Update: Since this first drive was published in April 2018, we have purchased and evaluated our own Jetta, and added a quick drive video. 

See the complete Volkswagen Jetta road test

For four decades, the Volkswagen Jetta has been positioned as a classier, more sophisticated choice than rival compact sedans. Now entering its seventh generation, the redesigned Jetta focuses more intently on American car shoppers, with more room, comfort, connectivity, and value for the money.

The Jetta is now based on Volkswagen’s current scalable architecture that underpins many of the brand’s models, from the Golf to the Atlas three-row SUV, which helps VW reduce costs through shared development and production. Consumers will see this reflected in a symbolic $100 drop for the base model and a list of features that has expanded compared with the outgoing Jetta.

2019 Volkswagen Jetta driving

We sampled a top-of-the-line version that we rented from Volkswagen for these initial driving impressions.

What we drove: 2019 Volkswagen Jetta SEL Premium
Engine: 147 hp, 1.4-liter turbo 4-cylinder
Transmission: eight-speed automatic
Base price: $18,545
Total cost: $26,945

How It Drives

Unlike other cars in this segment, and thanks to its turbocharging, there’s no need to push the engine to high revs to really get going.

The Jetta's turbocharged four-cylinder engine does a commendable job, delivering an energetic initial spurt off the line and shifting smoothly, thanks to its eight-speed automatic transmission. For die-hards who prefer shifting themselves, a six-speed manual transmission is available on the base car, but VW says it won’t bring any fuel economy advantage.

And that fuel economy is likely to be among the best in the segment. The EPA pegs it at 34 mpg combined, and we observed 33 mpg on our drive, according to the car's trip computer. 

Previous Jettas were taut, agile, and enjoyable to drive, but this new one is a bit dull. Its handling is sound, but this is not a car suited for brisk, entertaining drives.

Pushing the car a bit harder results in notable body lean, and the steering is neither particularly quick nor brimming with feedback. That said, taking the Jetta to its modest limits on the sharp turns of our track revealed a balanced behavior.

The ride is comfortable thanks to the compliant suspension that absorbs most road imperfections well. However, some sharp bumps tend to punch through as if the shock absorbers don’t have enough resilience to keep those impacts at bay. Some occasional thuds from the suspension hurt its overall refinement.

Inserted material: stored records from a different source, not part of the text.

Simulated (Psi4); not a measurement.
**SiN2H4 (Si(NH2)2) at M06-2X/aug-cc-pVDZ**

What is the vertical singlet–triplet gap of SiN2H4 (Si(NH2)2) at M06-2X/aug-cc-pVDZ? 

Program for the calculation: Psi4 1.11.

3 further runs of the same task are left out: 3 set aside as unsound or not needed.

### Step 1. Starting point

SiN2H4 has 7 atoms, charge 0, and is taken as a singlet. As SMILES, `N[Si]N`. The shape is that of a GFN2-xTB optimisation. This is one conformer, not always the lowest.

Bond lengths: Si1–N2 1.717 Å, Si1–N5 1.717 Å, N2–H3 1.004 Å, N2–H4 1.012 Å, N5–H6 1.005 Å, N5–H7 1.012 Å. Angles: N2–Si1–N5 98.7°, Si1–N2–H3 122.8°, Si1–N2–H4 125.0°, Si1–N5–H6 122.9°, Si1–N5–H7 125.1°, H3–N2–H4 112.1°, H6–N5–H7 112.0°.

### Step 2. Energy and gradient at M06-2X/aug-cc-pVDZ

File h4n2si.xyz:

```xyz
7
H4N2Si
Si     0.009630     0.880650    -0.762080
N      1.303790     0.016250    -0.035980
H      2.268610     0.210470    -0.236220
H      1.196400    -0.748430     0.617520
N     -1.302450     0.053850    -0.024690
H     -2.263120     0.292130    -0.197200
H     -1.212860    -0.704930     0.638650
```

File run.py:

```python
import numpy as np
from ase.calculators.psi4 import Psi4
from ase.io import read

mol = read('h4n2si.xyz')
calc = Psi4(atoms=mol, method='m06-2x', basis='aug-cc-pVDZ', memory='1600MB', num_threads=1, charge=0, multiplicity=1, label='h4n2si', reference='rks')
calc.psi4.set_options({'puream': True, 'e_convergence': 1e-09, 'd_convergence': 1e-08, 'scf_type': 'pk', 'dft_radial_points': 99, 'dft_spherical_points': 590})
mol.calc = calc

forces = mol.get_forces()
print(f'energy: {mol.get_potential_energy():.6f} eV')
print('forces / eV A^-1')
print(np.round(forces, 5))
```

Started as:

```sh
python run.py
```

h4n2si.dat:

It’s a relatively quiet car, particularly among compact sedans, and it suppresses road and tire noise well, but wind noise at highway speeds is noticeable.

2019 Volkswagen Jetta interior


Thanks to its stretched dimensions, the Jetta is quite roomy for a compact sedan. In fact, at 185 inches, it’s the longest one in the segment.

The base S trim is the only one that comes with cloth seats; the next trim, the SE, comes with faux leather. The top-shelf SEL Premium gets real leather and power seats with two-way lumbar adjustment, a setup that proved comfortable even on a long drive. The upright driving position is well sorted, but the driver’s right knee tends to rub against the center console.

The SE also throws in automatic climate control, front heated seats, and a sunroof. And the soft-touch upper dash gives the Jetta an interior ambience edge over most of its competitors.  

There are plenty of storage places, including a bin under the nicely padded armrest that can accommodate an iPad mini, as well as generous pockets built into the doors for water bottles, umbrellas, and whatnot. One odd miscue is the low dash vents, which are likely to freeze the right elbow and knee of the driver.

The controls are just about as simple as they come these days. The optional 8-inch touch screen is vivid and responds quickly to commands. Despite the tilted, driver-cockpit design, the infotainment screen is a bit of a reach for drivers, particularly tall ones who must sit farther back. Steering-wheel shortcuts are easy to use to interact with the audio system, and even for starting phone calls through a list of recent calls.

Among the standard gadgets in higher trims is a configurable full-color instrument panel that, at a press of a button, hides the traditional round gauges and expands the display of trip info, audio selection, phone task, or navigation map. It’s a neat approach that will impress passengers.

All Jettas will come with Android Auto and Apple CarPlay compatibility standard. The SEL and SEL Premium trims get navigation, as well as VW’s Car-Net telematics system for emergency notification and remote lock/unlock/start functions.

In the back, the seats offer ample space and a comfortable seating position.

Safety & Driver-Assist Systems

Forward-collision warning, low-speed automatic emergency braking, and blind-spot warning are standard on all trims except for the base S trim, where they are optional. SEL and SEL Premium trims get adaptive cruise control, lane-keeping assist, and a wider range of automatic emergency braking.  

Bottom Line

In an era when Toyota is making an effort to make its cars more engaging to drive, Volkswagen, at least in its mainstream models, seem to be walking away from its once-defining trait. Clearly, the new Jetta is no longer a budget sports sedan. Instead, it’s an easy-going car that piles on the room, comfort, ease of use, modern connectivity, and upscale features.